Per-component repositories

Iris Garcia iris at sun.com
Wed Mar 5 12:54:35 PST 2008


Hi, David.

>                            Is there any reason to check out just 
> one of the repositories?  (just one tree rather than the whole forest) 

I debatted about that one for a while.  Given the way that various portions of
the build system currently works (for instance, it is difficult to get a
javadoc build if you only have a single repository in the forest), in my mind
developers should operate on forests by default... hence this comment in
"Respositories: Cloning":
 
  http://openjdk.java.net/guide/repositories.html#clone
  
  It is strongly recommended for developers to clone the entire
  project's forest, rather than a single repository. This is the only
  means to ensure consistency in builds. The follow example illustrates
  how to clone the entire tl forest into the directory mytl.

Here's what the Guide says about retrieving only a single repository in the
forest:

  If reading a limited portion of the source is the only goal, it is
  possible to clone a single repository from a project forest. For
  instance, this example shows how to clone the langtools repository
  from the tl project into the default destination directory.

Since I've always had partial repositories in the old "CodeManager" system
(sometimes consisting of only a single file or small directory), I can see many
other uses of a single repository.  In fact, I'm going to guess that large
portions of developers are going to care about only a single part of the
repository.  For instance, jaxws developers will probably largely operate on
the jaxws tree, so the other trees may not be interesting.  Similar comments
can probably be made for hotspot and language developers.  My guess is for this
approach to be successful, the developer needs to be very comfortable with the
build structure and any potential side-effects their modifications may cause.
For instance, as a developer in Core Libraries, it would seem that I only need
to retrieve the "jdk" portion of the repository since that's where the
implementation of those classes resides.  However, I would need to be pretty
confident to not do a full build of the entire forest before I did my commit.
Even if I was only modifying javadoc, I'd still need the forest for a full
javadoc build.

> However there is the issue of the individual team repositories.  Is 
> there a way to discover the full set of repositories we're hosting on 
> openjdk.java.net??  

Yes, from the Guide, "Terminology and Naming Scheme":

  The OpenJDK repository forests are located at http://hg.openjdk.java.net/.

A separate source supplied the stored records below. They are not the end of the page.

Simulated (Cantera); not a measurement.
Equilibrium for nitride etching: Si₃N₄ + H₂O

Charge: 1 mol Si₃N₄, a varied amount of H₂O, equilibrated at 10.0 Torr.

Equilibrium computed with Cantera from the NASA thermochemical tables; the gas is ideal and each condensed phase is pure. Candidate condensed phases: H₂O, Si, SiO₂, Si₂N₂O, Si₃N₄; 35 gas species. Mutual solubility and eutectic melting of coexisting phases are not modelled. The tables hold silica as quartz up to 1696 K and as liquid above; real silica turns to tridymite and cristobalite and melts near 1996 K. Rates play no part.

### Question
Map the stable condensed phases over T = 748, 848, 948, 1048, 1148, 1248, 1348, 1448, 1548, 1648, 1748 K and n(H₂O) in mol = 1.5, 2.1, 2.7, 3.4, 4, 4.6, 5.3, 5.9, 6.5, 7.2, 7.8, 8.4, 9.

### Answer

>                      And also the parent/child relationships between 
> those repositories?

I haven't verified the diagram for this, but I believe that the relationship is
similar to what we've had historically and it's something like this:

- MASTER
  - 2d
  - awt
  - build
  - corba
  - hotspot
    - hotspot-comp
    - hotspot-gc
    - hotspot-rt
    - hotspot-svc
  - i18n
  - jaxp
  - jaxws
  - l10n
  - tl
    - jsn
  - modules
  - swing

I'm not sure where "nio2" goes since it's not in use.  Logical candiates are
directly to the MASTER and to tl.  I'm also not certain how the serviceability
and JMX teams will be handling their putbacks.  I think they're going back
directly into TL, but I'd need to check the commit logs to verify.